Saturday, April 30, 2011

So ballsy!

One of our clever young linguistics majors, Colin Williams, asked me about the word "ballsy" the other day. He wondered if it wasn't in violation of the "inflection outside of derivation" mantra. It sure looks like a plural "-s" inside a derivational (N -> A) "-y" (cf. "hand/handy"). My tired old brain has been working overtime thinking about this. Somehow I want to say, no, no, no, there's a derivational suffix "-sy". But is there? I've come up with a (short) list of others like it: folksy, artsy, bluesy, gutsy, newsy, outdoorsy, sudsy... (I decided that "footsy" doesn't count because it's a noun.) It sure looks like the plural "s" on all of those. Especially "blues," "news," and "suds" - which don't occur without their "s" (in the same meaning). "Folksy" is a little weird, because the people referred to would usually be the folk rather than the folks. But for the rest: the arts, the blues, guts, the news, the outdoors, and suds - well, they do usually have their plural "-s" on them. Whaddya think?

8 comments:

Anonymous said...

Don't forget "handsy," as in, "You were a little too handsy with my wife," meaning, "You put your hands all over my wife."

Chris Bogart said...

If "blues" doesn't occur without its "s", then how is it a plural? In every one of your cases, removing the "s" results in a word that I don't think of as the singular of the original. So IMO these are not plural inflections, although some of them evolved from plurals historically.

Monica said...

I was taking them as pluralia tantum, which I hasten to add might be wrong. So like "scissors" & "pants" - there's an obvious reason why we would treat them as plural (2 blades, 2 legs). But yeah, we can push the question a bit farther back and say, if that -s is separate from the -y, is that really the plural -s?

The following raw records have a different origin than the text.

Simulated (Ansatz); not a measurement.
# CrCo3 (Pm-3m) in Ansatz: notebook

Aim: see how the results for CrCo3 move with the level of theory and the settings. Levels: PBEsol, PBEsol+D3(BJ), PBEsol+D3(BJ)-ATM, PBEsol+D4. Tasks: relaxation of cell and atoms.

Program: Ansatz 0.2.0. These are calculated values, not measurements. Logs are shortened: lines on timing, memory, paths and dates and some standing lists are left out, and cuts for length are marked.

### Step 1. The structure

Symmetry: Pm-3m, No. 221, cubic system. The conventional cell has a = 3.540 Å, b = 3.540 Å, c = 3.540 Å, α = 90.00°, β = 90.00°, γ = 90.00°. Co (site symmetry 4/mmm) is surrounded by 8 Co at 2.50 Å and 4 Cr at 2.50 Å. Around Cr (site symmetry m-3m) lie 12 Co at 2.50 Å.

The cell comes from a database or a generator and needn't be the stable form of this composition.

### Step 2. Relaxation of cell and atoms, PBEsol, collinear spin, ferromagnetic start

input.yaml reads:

(Does plural ever just function to make something a mass N? That seems more like what's going on with the -s in "news," "blues," "suds"...???)

Elliott said...

i think they've become lexicalized. your guts, the arts, the outdoors, and so on. we can peer into the morphology at this moment, but further on it may become more opaque. so, no, it's not a new -sy morpheme , i dont think. the -s is just becoming part of the lexical representation, and then just the regular old -y quality modifier morpheme.

Ellen Kozisek said...

I think they are non-count nouns that derive from plural nouns. Well, except outdoors derives from an adjective.

Some of them would even take a singular noun. Blues is my favorite type of music. The outdoors is a great place to spend a nice day. The news is bad today.

David Craig said...

Folksy: I would use folks to refer to my close relatives but also in the phrase "just plain folks". We have folky but that would, I think, be limited to the sort of culture centered around '60s type folk music revival.


We have "the arts" as a general term. You might say that sculpture was an art or music or painting was an art. When you're referring to the whole conglomerate it's the arts. But we also have the word arty and I don't think its meaning is all that different from artsy.

The blues is a genre. We have different kinds, but unlike the arts the individual examples, Chicago Blues, Kansas City Blues, Delta Blues, et al, are still blues, not a blue.

Gutsy, newsy, and sudsy, as has already been pointed out don't really have -s less forms. Well, there is gut but that doesn't have the metaphorical meaning of guts.

I think I would classify balls with scissors and pants. They normally travel in pairs.

Laurelin said...

I second David.

Folks (n) cannot be the plural of Folk (adj), and so /-s/ is in that case derivational.
Arts (n) does not refer to many or much Art, and so is also derivational
Blues (n) is not the plural of blue (n) ® Derivational
Same with gut/guts, new/news, and outdoor/outdoors.
Suds appears to be a mass noun for which there is no singular, so /-s/ cannot be a plural morpheme.

Since none of these morphemes are inflectional in the first place, addition of a /-y/ does not violate the “inflection outside of derivation” rule. The /-s/ here does not appear to be a plural marker functionally, though it does have the same phonological realization.

The two exceptions are balls and hands, both of which generally occur in pairs. However, unlike trousers and scissors, the singular forms ball and hand are perfectly grammatical.

Is it possible that the affix /-y/ retrospectively lexicalizes balls and hands?

Ellen Kozisek said...

Oops... I meant some of them would even take a singular verb.